Scottish cities compete for culture capital title

Aberdeen and Dundee are the Scottish hopefuls for city of culture 2017
Image caption Aberdeen and Dundee are the Scottish hopefuls for city of culture 2017

Aberdeen and Dundee are among the list of cities contending to be the UK City of Culture in 2017. They are bidding to follow on from Londonderry, which is the first UK city to be awarded the title. Why do cities compete for titles like this and what are the benefits?

Visitors to Aberdeen often comment on its big sky, a particular quality of northern light.

"I notice that in the work of my students," says Prof Paul Harris, head of Gray's School of Art in the city.

"And I think that gives us the opportunity to have distinctive themes, perhaps."

It is something the City of Culture bid team in Aberdeen want to highlight, along with other things such as Aberdeen's contribution to the world.

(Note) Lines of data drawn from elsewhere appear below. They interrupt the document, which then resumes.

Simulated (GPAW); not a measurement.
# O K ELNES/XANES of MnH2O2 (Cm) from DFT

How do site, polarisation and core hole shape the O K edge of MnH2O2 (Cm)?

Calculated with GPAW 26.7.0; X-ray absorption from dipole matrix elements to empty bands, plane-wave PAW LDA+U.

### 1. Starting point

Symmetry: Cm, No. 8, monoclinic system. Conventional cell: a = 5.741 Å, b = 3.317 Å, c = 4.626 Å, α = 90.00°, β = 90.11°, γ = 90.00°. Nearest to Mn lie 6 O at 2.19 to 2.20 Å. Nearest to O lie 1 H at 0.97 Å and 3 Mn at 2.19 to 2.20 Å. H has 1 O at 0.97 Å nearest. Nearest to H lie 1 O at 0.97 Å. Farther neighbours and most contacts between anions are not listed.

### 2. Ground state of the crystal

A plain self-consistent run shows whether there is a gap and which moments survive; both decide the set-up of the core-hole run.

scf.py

"We have an active voluntary sector within the cultural sector," continues Prof Harris, "and they're really the lifeblood of the activities."

Although he is not part of the bid team he is in no doubt about what the city has to offer.

"We also have significant collections and archives; we've got high quality cultural venues and a diverse cultural programme.

"If you combine all of that with great bars, good restaurants and decent leisure facilities it really does make a cultural offer which I think is as good as anybody's."

Further down the coast and, historically, Dundee's reputation was all about jute, jam and journalism.

Now it is forging a new identity with waterfront regeneration, plans for the V&A museum in Dundee, as well as a worldwide reputation for the computer games industry and varied cultural venues.

The council wants the bid to be about the whole city.

"Confidence in the city has been building in the last few years," says Lyall Bruce, a director at Fleet Collective, which brings together creatives, artists and designers.

Image caption A V&A museum is part of the plans for the regeneration of Dundee's waterfront

"There's a lot of people taking risks and doing things that they wouldn't have otherwise," he says.

"A lot of people who would have sat around thinking how's the city going to help me, they're starting to say, actually how can I help the city and that's a great thing.

"That's when a city really starts to make an impact."

"Historically a lot of people have left Dundee and gone elsewhere and so it's only recently that people are actually deciding that we love this city, it's a really great city, we want to stay here and make our lives here and that's where the culture is coming from."

The UK City of Culture programme is UK-government administered and was inspired by Liverpool's time as European Capital of Culture in 2008.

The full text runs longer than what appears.